Spoiler alert: this breakdown divulges information about the plot of the film.
When I did a structure breakdown of Casino Royale, I focused on the single most important technique the writers used to kick that story to a whole new level: they gave Bond a psychological and moral weakness. This element transformed Bond from a super-hero to a human being with exceptional physical abilities. More importantly, it made it possible for James Bond to undergo character change. So the audience got to see Bond succeed on two tracks: the action line and the character line.
Giving the action hero a weakness is a technique brought over from the drama form, which gives us the most subtle and complex depiction of character of all story forms.
Combining character flaw with the myth-action hero is also the main technique writers have used in the last decade to reboot the big story franchises. We’ve seen it in the Batman films, Star Trek, the Bourne films and Rise of the Planet of the Apes.
In Skyfall, the writers have pushed the strategy of applying drama techniques to the myth-action forms even further. But because of problems in execution, the cost is high. I would go so far as to say that this is not James Bond.

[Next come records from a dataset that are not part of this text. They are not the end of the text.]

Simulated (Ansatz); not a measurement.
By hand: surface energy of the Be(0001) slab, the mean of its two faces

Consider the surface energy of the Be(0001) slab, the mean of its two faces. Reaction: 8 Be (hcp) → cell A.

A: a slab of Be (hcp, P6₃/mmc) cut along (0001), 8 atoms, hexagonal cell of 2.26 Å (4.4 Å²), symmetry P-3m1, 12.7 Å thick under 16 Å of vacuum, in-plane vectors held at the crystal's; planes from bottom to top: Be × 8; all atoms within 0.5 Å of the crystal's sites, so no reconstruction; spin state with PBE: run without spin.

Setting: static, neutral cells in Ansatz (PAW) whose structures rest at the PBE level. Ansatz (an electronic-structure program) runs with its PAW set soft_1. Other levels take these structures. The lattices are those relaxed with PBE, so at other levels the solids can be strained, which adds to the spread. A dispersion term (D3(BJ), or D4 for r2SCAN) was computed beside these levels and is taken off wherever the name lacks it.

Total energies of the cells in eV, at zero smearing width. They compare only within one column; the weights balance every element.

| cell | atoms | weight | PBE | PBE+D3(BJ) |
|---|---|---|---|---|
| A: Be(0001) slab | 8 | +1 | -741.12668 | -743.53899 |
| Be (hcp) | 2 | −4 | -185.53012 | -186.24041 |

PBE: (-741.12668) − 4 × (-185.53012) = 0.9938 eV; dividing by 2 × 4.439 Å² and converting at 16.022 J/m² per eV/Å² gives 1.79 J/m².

As in Casino Royale, the Skyfall writers begin by establishing some severe weaknesses for Bond. But instead of a coldness and arrogance that gets women killed, this Bond is getting old. Like Butch Cassidy and the Sundance Kid, Bond has to face the fact that he may be over the hill. Notice this causes Bond some psychological problems as he begins to question himself and what he does, but it is not a moral problem.
For this actor, it’s also not very believable. Daniel Craig may not be in his 20s, but he is one buff dude, as the opening action scene ably shows. Yes, he takes a bullet, but he survives a horrendous fall that’s right out of Sherlock Holmes and the Reichenbach Falls.
In classic myth fashion, Bond is forced to undergo a series of physical tests before he can rejoin MI6. He fails these tests, which highlights the fact that he is over the hill. But again, it’s not believable, because as soon as he has to face a real test he is his old Bond self.
Once Bond is back in the fight, the story shifts to its real focus, whether to replace M with Gareth Mallory, played by Ralph Fiennes. This is the second technique the writers take from drama. Where in the past M was just a rarely seen ally, now she is front and center and provides personal conflict with Bond. The two have been in conflict before, but it’s been mostly M trying to keep the reins on the roguish Bond. And the intimacy between the two is sprung on the audience for the first time in this film. Though Judi Dench tries mightily to make it real, you can’t make the audience feel something that hasn’t been set up in the story.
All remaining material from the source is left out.